The Historic Lizzie Borden House Bed & Breakfast

Lizzie Borden: an Imperfect Crime

Welcome to Weird Wednesday! Today we’re visiting 1892 Fall River, Massachusetts. It’s a hot August day, and the house beside us is about to go from inconspicuous to infamous.

I have actually been to Lizzie Borden’s house. It’s a bed and breakfast now. I stayed a night with my oldest kiddo, then 15, with myself in Lizzie’s room, and kiddo in Lizzie’s sister Emma’s room. Neither of us were brave enough to sleep in the murder room.

(Side note: we happened to be there when Buzzfeed Unsolved was filming their Lizzie Borden episode, so if you hear people tromping through the house in the background, that’s probably us!)

You may know the poem: Lizzie Borden took an ax / Gave her mother forty whacks / When she saw what she had done / She gave her father forty-one. Turns out almost none of that is actually true. So let’s take a look at what really happened.

Lizzie Borden was 32 years old when her father and stepmother were brutally murdered in their own home. On the morning of Aug 4, 1892, there were three people in the house: Lizzie, her stepmother Abby, and the maid, Bridget Sullivan. Bridget spent the morning outside, cleaning windows, while Lizzie was inside. Abby spent the morning getting murdered.

At some point, someone beat Abby with an axe until she died face-down on the floor of the upstairs guest bedroom (18 whacks, not 40). Later in the morning, Lizzie’s father Andrew came home and took a nap on the sofa in the front room. A short while afterward, Lizzie screamed, saying she’d found him beaten to death with an axe (11 whacks).

Sign over the stairs at the B&B 

Here’s where it gets complicated, and why the case is still so famous. There are some very hard things to explain if Lizzie was not the murderer—and equally hard things to explain if she was. I’ll give you some of the run-down we got at the B&B.

Where was Abby? Lizzie claimed her stepmother Abby had received a note from a sick friend and left on a visit. When the police arrived after Andrew’s body was discovered, Lizzie said she thought she’d heard her stepmother come home and that people should go looking for her. That’s when Abby’s body was found, visible on the floor as soon as somebody got partway up the stairs.

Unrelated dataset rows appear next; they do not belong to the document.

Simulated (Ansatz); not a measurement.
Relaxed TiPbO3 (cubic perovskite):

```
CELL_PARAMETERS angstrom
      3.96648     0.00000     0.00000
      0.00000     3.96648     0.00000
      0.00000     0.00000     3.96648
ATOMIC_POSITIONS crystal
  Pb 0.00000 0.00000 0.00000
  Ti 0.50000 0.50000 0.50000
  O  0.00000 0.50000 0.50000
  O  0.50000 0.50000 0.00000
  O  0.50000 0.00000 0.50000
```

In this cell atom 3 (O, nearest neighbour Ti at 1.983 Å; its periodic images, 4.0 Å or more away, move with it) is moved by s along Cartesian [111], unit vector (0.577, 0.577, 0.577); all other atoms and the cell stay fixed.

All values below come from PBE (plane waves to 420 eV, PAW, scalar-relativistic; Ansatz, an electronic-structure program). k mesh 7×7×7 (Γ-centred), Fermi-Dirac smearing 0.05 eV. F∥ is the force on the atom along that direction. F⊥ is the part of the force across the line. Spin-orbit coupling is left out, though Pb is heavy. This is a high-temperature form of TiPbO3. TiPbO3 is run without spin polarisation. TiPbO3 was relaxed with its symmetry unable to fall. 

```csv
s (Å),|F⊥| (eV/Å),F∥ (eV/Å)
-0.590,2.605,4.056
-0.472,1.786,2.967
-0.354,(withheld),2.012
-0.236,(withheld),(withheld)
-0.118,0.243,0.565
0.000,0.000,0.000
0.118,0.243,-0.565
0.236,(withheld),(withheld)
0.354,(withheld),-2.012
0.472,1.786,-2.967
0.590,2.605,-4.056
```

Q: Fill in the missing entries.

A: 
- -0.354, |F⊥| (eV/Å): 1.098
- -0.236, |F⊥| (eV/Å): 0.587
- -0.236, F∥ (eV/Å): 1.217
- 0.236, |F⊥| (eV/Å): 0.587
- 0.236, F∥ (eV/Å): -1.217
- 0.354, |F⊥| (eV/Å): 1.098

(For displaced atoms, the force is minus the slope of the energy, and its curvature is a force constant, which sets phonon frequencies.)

There are four problems for Lizzie with this timeline. First, it was obvious that Abby had been killed up to 90 minutes before Andrew. So she hadn’t left to see a friend, or if she had, she’d returned very quickly. Second, the murderer would have had to be hanging out in the house for an hour or so before Andrew came home and took his ill-fated nap, but made no attack on Lizzie. Third, when Lizzie discovered her father’s body, she didn’t run screaming from the house in fear there might be a deranged killer still around. And fourth, Bridget outside the house and Lizzie inside did not see the murderer come or go at all.

Lizzie Borden

So where was Lizzie, really? At the B&B they did a little test for us: they had us stand in the first-floor dining room while someone in the upstairs guest room dropped a weight that matched that of Abby Borden. When the weight hit the floor, the house shook. There is no way Lizzie could have been in the house and not heard her stepmother fall. (Nor could she have started to climb the stairs for any reason without seeing Abby’s body, though Lizzie didn’t say she’d gone upstairs. But Bridget said she thought she heard Lizzie upstairs at some point.) Lizzie did claim she was out of the house for her father’s murder, in the backyard eating pears from a tree.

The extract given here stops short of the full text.